Three-leg Antiferromagnetic Heisenberg Ladder with Frustrated Boundary Condition; Ground State Properties

TL;DR

This study investigates the ground state properties of a three-leg antiferromagnetic Heisenberg ladder with frustrated boundary conditions, revealing a gapped, dimerized ground state and extending findings to ladders with more legs.

Contribution

It demonstrates that the three-leg ladder has a gapped, dimerized ground state and introduces an exactly solvable model with next-nearest neighbor coupling, supported by numerical DMRG results.

Findings

The system has an excitation gap of approximately 0.28J_1 in the strong coupling limit.

Ground states are dimerized and break translational symmetry.

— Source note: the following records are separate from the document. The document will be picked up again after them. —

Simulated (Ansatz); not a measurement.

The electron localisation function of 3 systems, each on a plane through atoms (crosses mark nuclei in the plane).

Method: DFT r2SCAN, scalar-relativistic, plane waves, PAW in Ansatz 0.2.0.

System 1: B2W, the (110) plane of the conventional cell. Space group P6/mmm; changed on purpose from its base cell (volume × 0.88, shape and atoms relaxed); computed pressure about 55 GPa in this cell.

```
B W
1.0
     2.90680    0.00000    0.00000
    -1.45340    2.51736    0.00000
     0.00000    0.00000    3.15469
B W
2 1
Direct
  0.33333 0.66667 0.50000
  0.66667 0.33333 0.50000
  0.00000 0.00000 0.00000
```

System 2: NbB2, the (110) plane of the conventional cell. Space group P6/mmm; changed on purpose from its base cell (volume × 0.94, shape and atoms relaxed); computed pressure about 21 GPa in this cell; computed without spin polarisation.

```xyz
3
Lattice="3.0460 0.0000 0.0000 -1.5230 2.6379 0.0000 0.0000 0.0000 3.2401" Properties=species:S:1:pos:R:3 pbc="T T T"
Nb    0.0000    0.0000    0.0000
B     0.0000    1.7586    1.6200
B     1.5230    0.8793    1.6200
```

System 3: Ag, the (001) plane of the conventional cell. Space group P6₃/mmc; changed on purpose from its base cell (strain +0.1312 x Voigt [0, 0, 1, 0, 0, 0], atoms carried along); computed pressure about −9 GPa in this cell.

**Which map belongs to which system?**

The model with next-nearest neighbor coupling is exactly solvable and shares properties with the original model.

Abstract

The antiferromagnetic Heisenberg spin systems on the three-leg ladder are investigated. Periodic boundary condition is imposed in the rung direction. The system has an excitation gap for all antiferromagnetic inter-chain coupling ($J_{\perp}>0$). The estimated gap for the strong coupling limit ($J_{\perp}/J_1 \to \infty$) is 0.28$J_1$. Although the interaction is homogeneous and only nearest-neighbor, the ground states of the system are dimerized and break the translational symmetry in the thermodynamic limit. Introducing the next-nearest neighbor coupling ($J_2$), we can see that the system is solved exactly. The ground state wave function is completely dimer-ordered. Using density matrix renomalization group algorithm, we show numerically that the original model ($J_2=0$) has the same nature with the exactly solvable model. The ground state properties of the ladder with a higher odd number of legs are also discussed.